Design of the initial deployment of the NLR platform in 2015 had already banned the use of “Early TLS” protocol (v1.0 and prior) for Land Registry application users. By comparison, the PCI DSS 3.2 standard that enforced (credit) cardholder environments to adopt a similar stance only came into force much later in July 2018; 3 years later.

By 2016, TLS 1.1 was also banned for all internal users, leaving only TLS 1.2 enabled, save for one external service provider who had not been able to step up to enable TLS 1.2 in their service. This external provider has resolved their ability to use TLS 1.2, and all services are now operated at TLS 1.2 as a minimum.

With the above Java 11 update, the service is now looking to start a TLS 1.3 rollout both internally and with external integration partners, working closely with the AWS service teams and external service providers.

Key Exchange

The only key exchanges ever permitted on this environment have been ephemeral key exchanges, ensuring Forward Secrecy of all communications. This involved ensuring only Diffie-Hellman Ephemeral (DHE) or Elliptical Curve Diffie-Hellman Ephemeral (ECDHE) exchanges were configured; over time Akkodis expects to drop DHE for just ECDHE key exchange.

Symmetric Bulk Ciphers

When it came to Bulk Ciphers, it was decided to only support AES in either 128- or 256-bit block sizes, and with either CBC or GCM mode (Chain Block Cipher, or Galois/Counter Mode). In 2018 Microsoft announced that CBC was no longer secure, and the service has indicated to its integration partners that the intent is to deprecate CBC mode in the near future.

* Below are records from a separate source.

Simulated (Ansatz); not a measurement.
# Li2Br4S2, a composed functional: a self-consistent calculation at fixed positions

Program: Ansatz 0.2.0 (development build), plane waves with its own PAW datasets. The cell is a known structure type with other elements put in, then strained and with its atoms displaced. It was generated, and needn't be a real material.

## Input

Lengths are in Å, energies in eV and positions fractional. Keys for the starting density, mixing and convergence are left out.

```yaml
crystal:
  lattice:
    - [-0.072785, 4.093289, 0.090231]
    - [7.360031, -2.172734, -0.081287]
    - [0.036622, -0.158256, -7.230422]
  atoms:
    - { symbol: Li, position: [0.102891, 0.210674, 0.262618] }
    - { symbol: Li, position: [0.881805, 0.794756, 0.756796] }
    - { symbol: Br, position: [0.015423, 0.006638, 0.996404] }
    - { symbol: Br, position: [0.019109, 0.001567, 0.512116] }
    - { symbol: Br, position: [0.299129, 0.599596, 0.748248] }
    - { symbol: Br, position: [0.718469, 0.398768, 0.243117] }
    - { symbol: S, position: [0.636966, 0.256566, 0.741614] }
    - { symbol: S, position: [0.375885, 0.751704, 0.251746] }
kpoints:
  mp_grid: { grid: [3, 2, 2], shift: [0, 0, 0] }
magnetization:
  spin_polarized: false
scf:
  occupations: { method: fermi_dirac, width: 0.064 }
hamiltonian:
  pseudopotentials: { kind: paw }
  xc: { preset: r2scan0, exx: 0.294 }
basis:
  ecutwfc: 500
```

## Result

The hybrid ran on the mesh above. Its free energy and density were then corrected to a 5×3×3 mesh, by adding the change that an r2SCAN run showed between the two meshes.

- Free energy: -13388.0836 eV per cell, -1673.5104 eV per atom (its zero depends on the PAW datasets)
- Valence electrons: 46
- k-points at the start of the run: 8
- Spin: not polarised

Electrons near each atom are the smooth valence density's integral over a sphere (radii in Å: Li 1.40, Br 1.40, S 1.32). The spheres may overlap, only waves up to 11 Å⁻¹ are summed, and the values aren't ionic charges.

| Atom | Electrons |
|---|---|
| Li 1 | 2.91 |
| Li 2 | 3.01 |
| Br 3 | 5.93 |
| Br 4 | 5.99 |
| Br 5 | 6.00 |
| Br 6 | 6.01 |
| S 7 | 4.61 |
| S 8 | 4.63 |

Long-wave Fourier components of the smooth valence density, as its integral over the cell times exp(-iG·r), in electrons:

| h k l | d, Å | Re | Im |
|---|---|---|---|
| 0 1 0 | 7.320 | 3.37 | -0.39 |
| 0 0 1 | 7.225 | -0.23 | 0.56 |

The NLR project has long prioiritised the use of GCM, and will terminate support for CBC at over time.

Message Authentication Code

Originally the service supported MAC using SHA-1, SHA2-256, and SHA2-384, but the service has now deprecated SHA-1 as it does not meet current acceptable minimal requirements for reliability and collision space.

X509 TLS Certificate Handling

Improvements to the Amazon Certificate Manager service meant the service has also swapped x509 certificates from being email-validated to DNS validated. This means a certificate can have its corresponding authorisation key/value pair left in DNS perpetually, and the certificate would be automatically authorised – and deployed – before expiry without human intervention, a clear win over the manual process exercised by many organisations, and removing the danger of missing doing this before expiry.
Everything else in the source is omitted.